April 15, 2014

Smile, You're In...

I should have taken a picture of the sign: Smile, you're in :D usseldorf! I did smile, as I have been quite a bit lately. I was really hoping that I would have more time to blog, but it turns out when I'm traveling around Europe blogging takes a backseat in my brain.

So in order to try and avoid a blog post too long to read I'll stick to two stories and hope I can get some more details in later on.

First off, taking a train in a foreign country would probably be a bit scary no matter what. I mean, it was Germany, and I don't speak German, and I'd never been to Europe before. But then my flight was delayed four hours and I missed my trains.
So I had to learn how to buy new tickets and probably paid way too much that the delayed airline really should have paid. If I was someone else I would have hunted them down and made them. But of course I just paid whatever without even trying to figure out how much. I even splurged on a Sundae from Burger King to try and make myself feel better.
Then came the adventure of trying to find a way to connect the family that was going to meet me at midnight to tell them that I wouldn't get on a train until 1:30, though of course the train was delayed until almost 2:30.
So I wandered into the internet Hot Spot room with possibly homeless people possibly waiting to steal all of my belongings. But I went in anyway and locked myself into a room with all of these strangers (okay, I wasn't locked in and I sat right by the window, but still...) and eventually I asked someone to help my connect, and while my computer never did connect to the internet the man who thankfully spoke English let me use his cellphone. Sorry, his mobile phone.
So then I sat in the Hot Spot room for a while and then left to explore until a creepy man started following me around the empty train station after midnight trying to talk to me. So I followed around the few people still there until I met the nice lady with a bike headed to Paris who happened to be sharing my train and helped me figure out that step. And then the man with the license plate helped me through the next two trains, where I helped the English speaking guy with the turban and accidentally sat in first class until the ticket checker kicked me out and I eventually made it to my final destination of the day.

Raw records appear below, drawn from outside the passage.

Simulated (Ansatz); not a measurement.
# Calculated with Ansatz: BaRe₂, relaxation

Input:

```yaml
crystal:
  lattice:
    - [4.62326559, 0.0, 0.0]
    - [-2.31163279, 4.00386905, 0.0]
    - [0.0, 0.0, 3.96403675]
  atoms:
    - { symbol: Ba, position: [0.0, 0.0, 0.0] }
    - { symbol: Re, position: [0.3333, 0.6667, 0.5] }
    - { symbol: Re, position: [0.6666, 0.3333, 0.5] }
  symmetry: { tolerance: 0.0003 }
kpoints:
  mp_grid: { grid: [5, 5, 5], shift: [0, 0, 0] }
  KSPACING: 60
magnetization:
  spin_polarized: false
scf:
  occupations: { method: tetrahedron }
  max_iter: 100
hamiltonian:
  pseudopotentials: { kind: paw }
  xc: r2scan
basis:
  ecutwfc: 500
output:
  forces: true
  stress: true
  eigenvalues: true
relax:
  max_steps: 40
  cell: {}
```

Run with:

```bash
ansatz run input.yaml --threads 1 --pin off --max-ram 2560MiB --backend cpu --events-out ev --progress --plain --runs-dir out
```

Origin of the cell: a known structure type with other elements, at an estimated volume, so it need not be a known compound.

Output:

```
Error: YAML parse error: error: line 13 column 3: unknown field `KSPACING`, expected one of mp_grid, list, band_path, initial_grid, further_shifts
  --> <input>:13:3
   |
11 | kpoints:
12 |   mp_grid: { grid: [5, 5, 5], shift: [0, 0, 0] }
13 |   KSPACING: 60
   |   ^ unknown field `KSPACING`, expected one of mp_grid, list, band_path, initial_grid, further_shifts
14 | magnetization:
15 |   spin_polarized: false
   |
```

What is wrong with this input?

Wow.  That was longer than I meant. Oh well, you don't have to keep reading.

So fast forward to Konstanz and I'm with my friend looking at the locks on the side of a bridge and this guy comes up trying to talk to us and get us to fall for him or something. And then this other guy came up to ask why the locks were there, and he got really upset that they couldn't be opened again. "But the lock is like a covenant, so what if there is a breakage in the relationship? My question is, how do you get the key to open the lock?"
He kept repeating that over and over again, and our "you don't get the key back" didn't seem to be a satisfactory answer. So then he told us his sob story about the girl who ran off to the United States and came back pregnant and how he would never be able to trust another woman again.
Eventually we managed to get away without giving out our names and phone numbers and without going to "sit and talk". So while the first guy sat and felt sorry for himself that we both had boyfriends already the second guy repeated his story several times and wondered repeatedly why anyone would be so stupid as to eternally lock their love onto the bridge. I guess my friend and I are silly for thinking the locks are romantic, even though they definitely are.